For New York opera fans, the eternal question—“What’s the weather forecast for tonight?”—grows even more crucial in the summer. That’s because it’s the season when the most interesting (or at least the most anticipated) operatic events transpire outdoors.
The more remarkable of last week’s two big shows was the always intriguing “Bel Canto at Caramoor” program, offering a full-scale concert performance of the obscure early (1813) Rossini opera Aureliano in Palmira. In fact, “full-scale” is something of an understatement, since the version of the opera given Saturday night was based on a new edition by Caramoor’s director of opera Will Crutchfield, which adds about half an hour of music to an already long score.
The resulting behemoth ran close to four hours, including a single brief intermission. Quite a few Katonah, N.Y., locals jumped ship at the halfway point of the balmy but humid evening, and even the doughty NYC opera fanatics who trekked up to Westchester on a shuttle bus earlier that afternoon were grumbling of fatigue by the time they were unloaded at Grand Central Station around 1:30 a.m.

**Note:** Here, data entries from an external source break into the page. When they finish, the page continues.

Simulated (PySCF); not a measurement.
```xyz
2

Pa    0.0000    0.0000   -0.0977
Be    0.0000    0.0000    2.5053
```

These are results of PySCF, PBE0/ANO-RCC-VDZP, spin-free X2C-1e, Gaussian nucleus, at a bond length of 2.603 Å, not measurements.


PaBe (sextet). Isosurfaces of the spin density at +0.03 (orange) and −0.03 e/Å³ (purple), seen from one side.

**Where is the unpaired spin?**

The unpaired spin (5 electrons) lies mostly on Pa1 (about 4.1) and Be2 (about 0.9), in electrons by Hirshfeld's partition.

The conventional wisdom on Aureliano is that it’s a pretty lousy opera. This unfavorable impression seems justified by the fact that the opera was so infrequently revived after its first production that Rossini felt justified in raiding the score for spare parts. (At least three of Aureliano’s better melodies were later recycled into Il Barbiere di Siviglia.)
The Caramoor performance suggests this judgment on Aureliano needs to be revisited. True, the piece is dramatically inept. A basic flaw is that the most prominent role is assigned to neither of the piece’s leads—the soprano Queen Zenobia of Palmyra or the tenor Aureliano of Rome—but rather to Zenobia’s wimpy boyfriend Arsace. This role was created by the “last of the castratos,” Giambattista Velluti, whose superstar status meant he had to be given lots to sing even though the character doesn’t have much to say.
And yet Rossini did write some astonishingly lovely numbers for Arsace’s scenes, including a sequence of a prayer for the sheltering shepherds and a nostalgic lament for the young prince in the second act that would be highlights of any Romantic era opera. This and the rest of Arsace’s long role mezzo-soprano Tamara Mumford sang with melting lyricism with particular splendor in the many low-lying phrases taking her into the depths beyond low C.
Soprano Georgia Jarman is a long-time Crutchfield collaborator, mostly in lyric-coloratura roles as Gilda in Rigoletto, so it was a surprise to hear so big and vehement a sound in her Zenobia, not a girl but a warrior queen. Yet in more delicate moments, such as a descending ornament in triplets during one of the big ensembles, she retained filigree control.
Less successful was tenor Andrew Owens as the scheming Roman Aureliano. He ranted mightily and looked like a sexy James Bond villain, but his coloratura singing just missed that sense of arrogant virtuosity that can put over the second-drawer Rossini that makes up most of his part.
Crutchfield’s conducting was, as always, poised and crisp, with this year a slightly more mellow approach than in previous “Bel Canto” concerts, allowing more freedom for this singers to make the music breathe. The only complaint one could have was that Aureliano was too much of a good thing.
Earlier that week, the Metropolitan Opera avoided that pitfall by presenting a more modest program—barely 90 minutes—in Astoria’s Socrates Sculpture Park. On Monday’s absolutely perfect summer evening, against the stunning backdrop of sunset over Manhattan, a trio of young Met artists—soprano Michelle Bradley, tenor Kang Wang and baritone Yunpeng Wang—offered full-voiced performances of popular arias and duets.
Yunpeng Wang was the most polished of the group, tossing off an effortless version of Figaro’s “Largo al factotum” as he strolled among the picnicking audience. Kang Wang was perhaps the most promising with a big, muscular sound that made even Alfredo’s lyrical aria from La Traviata sound heroic. And Bradley is surely headed for diva status with her confident stage presence and the luscious soprano she poured over arias from Louise and La Rondine.
She capped the evening with the final encore, which she introduced with a charming and very personal speech about the world’s current tribulations and the need for hope and faith to overcome our troubles. Then, as she sang the first phrase of the spiritual “He’s Got the Whole World in His Hands,” you could hear from all around that quick gasp of breath that presages weeping. By the time Bradley soared to a golden high D-natural in the song’s last verse, her sobbing audience was united in communal, cathartic emotion.
She had the whole park in her hands.